The Blockchain — A sane explanation
One of the most overused and abused notions in the tech world today is that of the blockchain. Many people say that “the blockchain will revolutionise the world”, however, judging by the quality of the discourse, it is painfully obvious that few understand what the blockchain really is.
So, what is the blockchain?
The blockchain is an open, distributed database whose data is, by design, expensive to change.
In other words, the blockchain is like any other distributed database (think Apache Cassandra), except that you have to pay (a lot) if you want to insert or update data.
The only sane reaction to the definition above is: how weird! Why would anyone want pay to be able to add data to a database?
Fair question. After all, the entire purpose of a database is to, well, store data. And indeed, most (if not all) of the traditional database systems -Mysql, Postgres, Cassandra, you name it - make the implicit assumption that the effort spent on state mutations (inserts, updates, deletes) should be minimised.
Sure, occasional trade-offs are made: sometimes write speed is sacrificed at the expense of read speed, or vice-versa, depending on the underlying case. But at least there is an agreement of principle: data changes should be as cheap and as convenient as possible.
So there must be a good reason why the blockchain adopts the opposite philosophy.
A lot of people try to separate the blockchain from its primary implementation, Bitcoin (the cryptocurrency). They claim that the blockchain is the revolutionising technology, while Bitcoin, powered by the blockchain, is only a fad. Bitcoin will fall into oblivion, but the blockchain will change the world. Or so the saying goes.

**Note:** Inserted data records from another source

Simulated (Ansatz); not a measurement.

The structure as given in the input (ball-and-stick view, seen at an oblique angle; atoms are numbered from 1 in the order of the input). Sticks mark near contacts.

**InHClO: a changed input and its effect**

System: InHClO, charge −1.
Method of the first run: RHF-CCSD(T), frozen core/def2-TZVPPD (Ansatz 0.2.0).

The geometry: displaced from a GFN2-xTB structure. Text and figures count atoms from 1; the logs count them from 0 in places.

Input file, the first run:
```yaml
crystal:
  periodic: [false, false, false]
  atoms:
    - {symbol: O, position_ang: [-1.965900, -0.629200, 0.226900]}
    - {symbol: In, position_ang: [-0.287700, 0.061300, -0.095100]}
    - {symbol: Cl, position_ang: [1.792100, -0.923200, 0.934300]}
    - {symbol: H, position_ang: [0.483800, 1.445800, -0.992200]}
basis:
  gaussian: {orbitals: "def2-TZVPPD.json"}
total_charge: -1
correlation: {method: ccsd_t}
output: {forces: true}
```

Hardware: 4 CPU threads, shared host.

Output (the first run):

Yet it is obvious that by making this claim, these people betray their lack of understanding (or the fact that they are trying to sell you on something). You cannot separate the blockchain from Bitcoin, because if you were to do so, all you would be left with would be a very expensive and highly inefficient distributed database.
The reason why the blockchain makes it difficult and expensive to change its state is because of its primary (and probably only) application. Bitcoin is public, digital money. Most importantly, Bitcoin is not under the jurisdiction of any authority. As opposed to traditional currencies, there is no Bitcoin Central Bank, nor is there any Bitcoin Federal Reserve. It is all “magically” managed somehow, and the blockchain is the database that makes it possible.
But the blockchain is an open database, which means that everyone can, in theory, change its data. But since this database powers a money application, there is a big problem. Allowing open access to a money database is a recipe for disaster. In the absence of barriers, people would just add money to their account. I know I would.
So without central authority, how can you make sure that users stay honest? Read on…
There are only 3 entities that a blockchain keeps track off. There are 1) transaction outputs, which establish ownership of currency; 2) transactions, which group together transaction outputs and establish transfer of ownership, and 3) blocks, which group together and validate transactions and thus establish official history (blocks also give the blockchain its name). Let’s look into these in more details.
Transactions outputs (or TXOs, for short) are made out of 3 attributes: 1) the value, or the number of Bitcoins associated with this TXO, 2) the public key of an asymmetric cryptographic key pair and 3) the spent or unspent status, which determines if this output has been spent, or not yet.
TXOs establish ownership according to the following rule. If the status is unspent, then the owner of the private key that matches the public key is allowed to spend a quantity of Bitcoins equal to the TXO’s value. On the other hand, if the TXO status is spent, it is history. There is nothing that the owner can do. By the way, you can calculate your Bitcoin balance by summing the values of all unspent transaction outputs for which you posses the corresponding private key.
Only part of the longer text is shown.